The Primitives

60’s Pop

Jay Roberts (vocals, bass, organ, 1965-70), Geoff Eaton [Geoff Tindall] (lead guitar, 1964-65), John E. Soul (rhythm guitar, harmonica, 1964-65), Roger James (bass, 1964-65), Mal (vocals, 1965-70), Mike Wilding (drums, 1964-65), Mick Charleton (drums, 1965, 1970), Stuart Linnell (lead guitar, 1965), Dave Sumner (lead guitar, 1965-68, 1969, 1970), Pick Withers (drums, 1965-69), Ray Martinez (guitar, 1968-69), Renato Rosset (keyboards), Mike Fraser(keyboards, 1969-70), Robbie McIntosh (drums, 1969-70), Roger Peacock(vocals, 1970), Keith Burberry (organ, 1970), Carl Daykin (drums, 1970), Martin Fisher (bass, 1970), Laurie Jeffs (guitar, 1970)

always klick on pic’s.


Oxford, England

Formed in 1964


Discography:  The Primitives

Mal & the Primitives were basically the same as the Primitives, the long-running British R&B-rock group of the 1960s that never had hits, but put out a bunch of records with different lineups. For one single only, released in August 1965, they adapted the billing of Mal & the Primitives, Mal being lead singer Mal Ryder. Both sides of the single, "Every Minute of Every Day"/"Pretty Little Face," are included on the Primitives' Maladjusted CD compilation. "Every Minute of Every Day" is a fairly good, tough, and moody soul-rocker. In contrast, "Pretty Little Face," written by ex-Primitive John E. Soul, is a rather weedy beat ballad.

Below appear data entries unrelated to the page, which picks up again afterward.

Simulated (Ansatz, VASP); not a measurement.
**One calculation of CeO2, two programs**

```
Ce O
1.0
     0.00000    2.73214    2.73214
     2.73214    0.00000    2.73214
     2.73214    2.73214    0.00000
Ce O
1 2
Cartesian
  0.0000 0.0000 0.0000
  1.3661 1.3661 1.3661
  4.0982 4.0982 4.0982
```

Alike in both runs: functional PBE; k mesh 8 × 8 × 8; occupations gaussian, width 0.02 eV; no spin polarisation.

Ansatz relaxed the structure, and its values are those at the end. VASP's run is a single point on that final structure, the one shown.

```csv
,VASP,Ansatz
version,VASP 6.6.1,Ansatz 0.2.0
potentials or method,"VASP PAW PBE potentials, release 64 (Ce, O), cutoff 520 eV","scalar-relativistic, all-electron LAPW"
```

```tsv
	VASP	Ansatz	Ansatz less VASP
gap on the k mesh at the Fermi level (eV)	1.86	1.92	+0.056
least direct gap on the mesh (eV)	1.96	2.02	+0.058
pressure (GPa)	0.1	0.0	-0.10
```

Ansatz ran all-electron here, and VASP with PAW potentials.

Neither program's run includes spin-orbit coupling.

The Primitives were never, ever exactly a household name, even in Oxford, where they had a serious following as a club band -- and that's a reminder that some things in life and history, and even music, are just so unfair as to be unsettling. The Primitives never charted a record in England or America while a lot of lesser bands earned millions, and then suffered the indignity of attaining cult status among collectors, based on their sheer obscurity. The group, signed to Pye Records in 1964, never found even a small national audience in England, but managed to make a name for themselves in Italy -- where English bands had a rock & roll authenticity and credibility lacking at home -- and record an LP in Italy and an EP in France that have a recognized combined value in the range of 1,000 pounds on the collectors' market. The group itself was a complete musical cipher, owing to their obscurity, which wasn't overcome until Castle Communications issued their catalog on CD in 2003.